Published: 11th November 2011
|Preface Fang Yu and Chao Wang
|Keynote: String Analysis Tevfik Bultan
|Invited Paper: Practical Distributed Control Synthesis Doron Peled and Sven Schewe
|Invited Presentation: Shape Analysis Based on Forest Automata Lukas Holik
|Invited Presentation: Informed Swarm Verification of Infinite-State Systems Anton Wijs
|Trees over Infinite Structures and Path Logics with Synchronization Alex Spelten, Wolfgang Thomas and Sarah Winter
|Synthesis of Switching Rules for Ensuring Reachability Properties of Sampled Linear Systems Laurent Fribourg, Bertrand Revol and Romain Soulat
|A coinductive semantics of the Unlimited Register Machine Alberto Ciaffaglione
|Model Checking Probabilistic Real-Time Properties for Service-Oriented Systems with Service Level Agreements Christian Krause and Holger Giese
|A Probabilistic Temporal Logic with Frequency Operators and Its Model Checking Takashi Tomita, Shigeki Hagihara and Naoki Yonezaki
This volume contains the proceedings of the 13th International Workshop on Verification of Infinite-State Systems (INFINITY 2011). The workshop was held in Taipei, Taiwan on October 10, 2011, as a satellite event to the 9th International Symposium on Automated Technology for Verification and Analysis (ATVA). The INFINITY workshop aims at providing a forum for researchers who are interested in the development of formal methods and algorithmic techniques for the analysis of systems with infinitely many states, and their application in automated verification of complex software and hardware systems.
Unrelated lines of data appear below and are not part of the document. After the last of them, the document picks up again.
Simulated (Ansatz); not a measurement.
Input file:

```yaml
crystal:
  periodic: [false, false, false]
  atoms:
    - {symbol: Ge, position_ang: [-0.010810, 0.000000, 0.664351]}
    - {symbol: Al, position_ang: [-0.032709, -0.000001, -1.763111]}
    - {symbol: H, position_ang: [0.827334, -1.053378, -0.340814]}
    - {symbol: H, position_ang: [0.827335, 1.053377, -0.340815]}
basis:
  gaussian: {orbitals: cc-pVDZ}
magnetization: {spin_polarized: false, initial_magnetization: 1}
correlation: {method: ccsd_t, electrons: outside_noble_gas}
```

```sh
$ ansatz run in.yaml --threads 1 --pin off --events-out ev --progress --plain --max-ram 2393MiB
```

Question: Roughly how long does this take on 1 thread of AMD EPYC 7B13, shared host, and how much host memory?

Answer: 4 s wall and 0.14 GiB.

The program committee of INFINITY 2011 consisted of
Each workshop paper submission was reviewed by 3-4 committee members or external reviewers. We thank the external referees Torben Amtoft, Lukas Holik, Chih-Duo Hong, Ondrej Lengal, and Arnaud Sangnier for their help.
We thank Lukas Holik and Anton Wijs for their presentations. We also want to thank the ATVA 2011 Organizing Committee for taking care of the local organization and accommodating our special requests.
The keynote speakers at the workshop were
Tevfik Bultan (University of California, Santa Barbara, USA)
Doron A. Peled (Bar Ilan University, Israel)
The final proceedings will appear in the Electronic Proceedings in Theoretical Computer Science (EPTCS) series. We thank Rob Van Glabbeek and Rajeev Alur for their support.
October 2011, Fang Yu and Chao Wang
Most important Web application vulnerabilities, such as SQL Injection, Cross Site Scripting and Malicious File Execution, are due to inadequate manipulation of string variables. String analysis is a static analysis technique that determines the values that a string expression can take during program execution at a given program point. This information can be used to detect security vulnerabilities and program errors, and to verify that program inputs are sanitized properly. In this talk I will discuss my research group's work on automata-based symbolic string analysis techniques for automatic verification of string manipulating programs. Our approach consists of three phases: Given an attack pattern, we first conduct a vulnerability analysis to identify if strings that match the attack pattern can reach security-sensitive functions. Next, we compute the vulnerability signature which characterizes all input strings that can exploit the discovered vulnerability. Given the vulnerability signature, we then construct sanitization statements that 1) check if a given input matches the vulnerability signature and 2) modify the input in a minimal way so that the modified input does not match the vulnerability signature. We have developed a tool called Stranger that implements our automata-based symbolic string analysis approach. Stranger can be used to find and eliminate string-related security vulnerabilities in PHP applications.
We consider verification of programs manipulating dynamic linked data structures such as various forms of singly and doubly-linked lists or trees. We come with a novel representation of sets of shape graphs based on tree automata which combines advantages of automata-based approaches (higher generality and flexibility of abstraction) with some advantages of separation-logic-based approaches (efficient local reasoning). In our approach, a heap is split into several separated parts such that each of them can be represented by a tree automaton. The automata can refer to each other allowing the different parts of the heaps to mutually refer to their boundaries. Moreover, we come with a hierarchical representation of heaps by allowing alphabets of the tree automata to contain other, nested tree automata. Program instructions can be easily encoded as operations on our representation. This makes it possible to use a method based on a symbolic state-space exploration together with refinable abstraction within the so-called abstract regular tree model checking, and verify efficiently properties like null-pointer dereferences, absence of garbage, shape properties, etc.
Swarm verification and parallel randomised depth-first search are very effective parallel techniques to hunt bugs in large explicit state spaces. In case bugs are absent, however, scalability of the parallelisation is completely lost. Informed swarm verification is an extension, in which workers periodically communicate with a manager to perform bounded searches. The workers do not synchronise with each other, though. This scheme helps each worker to perform a finite search, even if the state space is infinitely large, while still benefitting from randomisation to find bugs quickly. Because the workers operate independently, this technique is very suitable for large-scale parallel explicit state space exploration on a computer cluster. A prototype of this technique has been implemented in the LTSmin toolset, developed at the University of Twente.